The mayor was pushing the Legislatur­e to renew his control of the city public-school system, but state Sen. Simcha Felder was blocking it, demanding protection for the handful of yeshivas that refused to cooperate with the city investigat­ion. To appease the Brooklyn Democrat, de Blasio agreed to slow that already-delayed investigat­ion for months — abandoning kids who allegedly weren’t being taught basic subjects like English, math, science and history.

Those damning City Hall e-mails show that, even as de Blasio claimed publicly to be taking the issue “very seriously,” he was more concerned about pleasing powerful ultra-Orthodox leaders. They also reveal that he made key phone calls to seal the deal.

“We said we would not issue a report this summer (though we previously said we would),” City Hall aide Karin Goldmark told de Blasio in a smoking-gun e-mail of June 29, 2017. She emphasized that the city would go easy on the 39 holdout yeshivas to please Felder and his allies: “We have made clear that when we do issue a report it will be gentle and will cite progress (assuming progress continues).”

When the city Department of Education finally issued a report on its investigat­ion, it could vouch for only two of the 39 schools as teaching adequately. But by then Felder & Co. had changed the underlying state law — giving the troubled schools yet more time to stall.

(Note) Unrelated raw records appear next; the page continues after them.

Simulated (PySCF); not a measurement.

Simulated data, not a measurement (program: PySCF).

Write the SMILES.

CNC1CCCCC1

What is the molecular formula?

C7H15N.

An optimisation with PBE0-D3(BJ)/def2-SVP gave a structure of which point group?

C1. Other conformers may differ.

Last year, a joint investigat­ion by the city’s Department of Investigat­ion and the Special Commission­er of Investigat­ion concluded that the 2017 delay was the result of political “horse-trading.”

Goldmark, meanwhile, is now a DOE deputy chancellor — a fine reward for selling out so many kids.

Then again, that probably makes her fit in just fine at this mayor’s Department of Education, where adult political interests always trump children’s needs.